Hi, as the title says, our kids just argue and whinge and procrastinate over everything and it is making me crazy. I find myself screaming at them daily. I know this is the wrong thing to do, and that its hurtful and damaging to them.
I am worried I am going to lose it and hurt them physically if I can't work out some ways to calm them down and get them to stop arguing and complaining constantly about absolutely everything.
They never do what they are asked to do, even if it is for something they want i.e. if they ask to go to the park and I say yes lets go you need to get dressed, they refuse to get dressed for at least 30 minutes, then once we're outside they won't get in the car... and on and on and on.
The whining is constant - just the sound of it makes my blood boil.

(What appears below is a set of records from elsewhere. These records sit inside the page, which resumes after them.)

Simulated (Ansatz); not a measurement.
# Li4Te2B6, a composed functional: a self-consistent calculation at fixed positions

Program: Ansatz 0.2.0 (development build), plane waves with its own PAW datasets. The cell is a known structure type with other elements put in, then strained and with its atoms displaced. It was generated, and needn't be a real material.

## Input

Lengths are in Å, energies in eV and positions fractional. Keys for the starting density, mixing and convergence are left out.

I don't feel like doing anything nice for them. I don't feel like letting them make any decisions (vegemite or peanut butter kind of decisions), I just want to say "look, you are making everything so hard that you get nothing at all until you can start being reasonable".
Only thing is... maybe they are totally normal and this is all totally normal behaviour and I am supposed to be insane because that's what parenting is all about?
Do you think they are bored or lonely? Do I need to stimulate them more or put them to bed earlier or ? ? ? I just don't know anymore!
They sleep from around 7.30pm to 6am. They have a balanced diet with limited treats i.e. toast with pb or vegemite for brekkie, plain milk, sandwiches and veggie sticks for lunch, fruit and yogurt for snacks, and always balanced dinners with plenty of veg and rice and meat. They watch about 1.5 hours tv per day, from 6-630 when they wake up and I am on the treadmill, and again from about 4.30-5.30 in the evening while I am doing dinner and winding down from work.
DD is in kindergarten and after school care for 3 days, and DS is in family day care 8.15-5.30 the same 3 days.
Our family is under a lot of pressure at the moment, we have a terminally ill person in our immediate family and I am also running a very small business outside of my 3 days of work outside the home - do you think they are picking up on my stress and anxiety?
Maybe our routine has nothing to do with it and its all about my reactions and responses to their behaviour... I don't know?